Question :
Describe the given function $f(z)$ below in the power series around the center of $z_0$ and determine the radius of convergence.
$$f(z)=\frac{1}{(z-i)(z+3)}\,;\quad z_0=0$$
My attempt:
$$\begin{align} f(z)&=\frac{1}{(z-i)(z+3)}=\frac{\frac{3-i}{10}}{(z-i)}+\frac{\frac{-3+i}{10}}{(z+3)}\\ &=\frac{i\frac{3-i}{10}}{i(z-i)}+\frac{\frac{-3+i}{10}}{3(1+\frac{z}{3})}\\ &=\frac{i\frac{3-i}{10}}{(1+iz)}+\frac{\frac{-3+i}{10}}{3(1+\frac{z}{3})}\\ &=\frac{3-i}{10}\sum_{n=0}^{\infty} \frac{z^n}{i^{n-1}}+\frac{-3+i}{10}\sum_{n=0}^{\infty} \frac{(-1)^nz^n}{3^{n+1}}\\ &=\frac{3-i}{10}\sum_{n=0}^{\infty}\left[\frac{1}{i^{n-1}}-\frac{(-1)^n}{3^{n+1}}\right]z^n \end{align} $$
With Cauchy-Hadamard formula :
$$\begin{align} \rho&=\lim_{n \to \infty} \frac{|a_n|}{|a_{n+1}|}\\ &=\lim_{n \to \infty} \left|\frac{3-i}{10}\left(\frac{1}{i^{n-1}}-\frac{(-1)^n}{3^{n+1}}\right)\right| \left|\frac{10}{3-i}\left(\frac{1}{i^{n}}-\frac{(-1)^{n+1}}{3^{n+2}}\right)^{-1}\right| \\ &=\lim_{n \to \infty} \left|\frac{1}{i^{n-1}}-\frac{(-1)^n}{3^{n+1}}\right| \left|\left(\frac{1}{i^{n}}-\frac{(-1)^{n+1}}{3^{n+2}}\right)^{-1}\right| \\ &=\lim_{n \to \infty} \left|\frac{3^{n+1}-(-1)^ni^{n-1}}{i^{n-1}3^{n+1}}\right| \left|\frac{i^n 3^{n+2}}{3^{n+2}-(-1)^{n+1}i^n}\right| \\ \end{align} $$
This is getting complicated.
Please help. is there an easy way to find the radius of convergence?

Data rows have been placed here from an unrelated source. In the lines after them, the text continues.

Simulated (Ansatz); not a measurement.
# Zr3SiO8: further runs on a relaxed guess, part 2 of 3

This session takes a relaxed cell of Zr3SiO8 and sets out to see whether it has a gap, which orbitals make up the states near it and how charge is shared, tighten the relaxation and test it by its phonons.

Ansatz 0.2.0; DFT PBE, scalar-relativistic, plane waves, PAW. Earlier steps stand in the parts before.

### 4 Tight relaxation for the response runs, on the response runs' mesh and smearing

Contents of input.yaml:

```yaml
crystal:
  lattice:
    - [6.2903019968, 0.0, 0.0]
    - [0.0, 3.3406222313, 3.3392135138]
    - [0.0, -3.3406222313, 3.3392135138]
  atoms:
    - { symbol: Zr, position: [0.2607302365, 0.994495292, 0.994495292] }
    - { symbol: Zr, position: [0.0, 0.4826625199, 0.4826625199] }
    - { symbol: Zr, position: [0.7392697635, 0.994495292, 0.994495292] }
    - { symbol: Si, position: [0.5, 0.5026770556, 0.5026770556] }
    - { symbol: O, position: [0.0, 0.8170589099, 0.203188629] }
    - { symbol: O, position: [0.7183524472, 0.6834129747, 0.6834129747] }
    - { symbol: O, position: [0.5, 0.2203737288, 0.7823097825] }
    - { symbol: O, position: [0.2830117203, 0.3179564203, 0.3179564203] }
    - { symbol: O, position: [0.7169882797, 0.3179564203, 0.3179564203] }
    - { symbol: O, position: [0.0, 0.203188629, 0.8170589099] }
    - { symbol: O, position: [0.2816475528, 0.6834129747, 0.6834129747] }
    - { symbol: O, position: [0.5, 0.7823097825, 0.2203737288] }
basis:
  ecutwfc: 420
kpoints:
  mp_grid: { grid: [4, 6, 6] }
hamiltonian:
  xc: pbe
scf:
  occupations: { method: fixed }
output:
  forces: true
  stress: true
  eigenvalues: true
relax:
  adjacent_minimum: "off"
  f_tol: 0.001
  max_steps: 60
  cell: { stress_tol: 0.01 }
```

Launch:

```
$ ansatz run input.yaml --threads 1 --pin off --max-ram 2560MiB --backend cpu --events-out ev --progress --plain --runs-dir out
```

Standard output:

The radius of convergence is the distance from the center of the expansion to the closest singularity.
In this case, the singularities are poles, so the radius is the distance from the center to the closest pole:
$$\min\{|0-i|, |0-(-3)|\}=\min\{1,3\}=1$$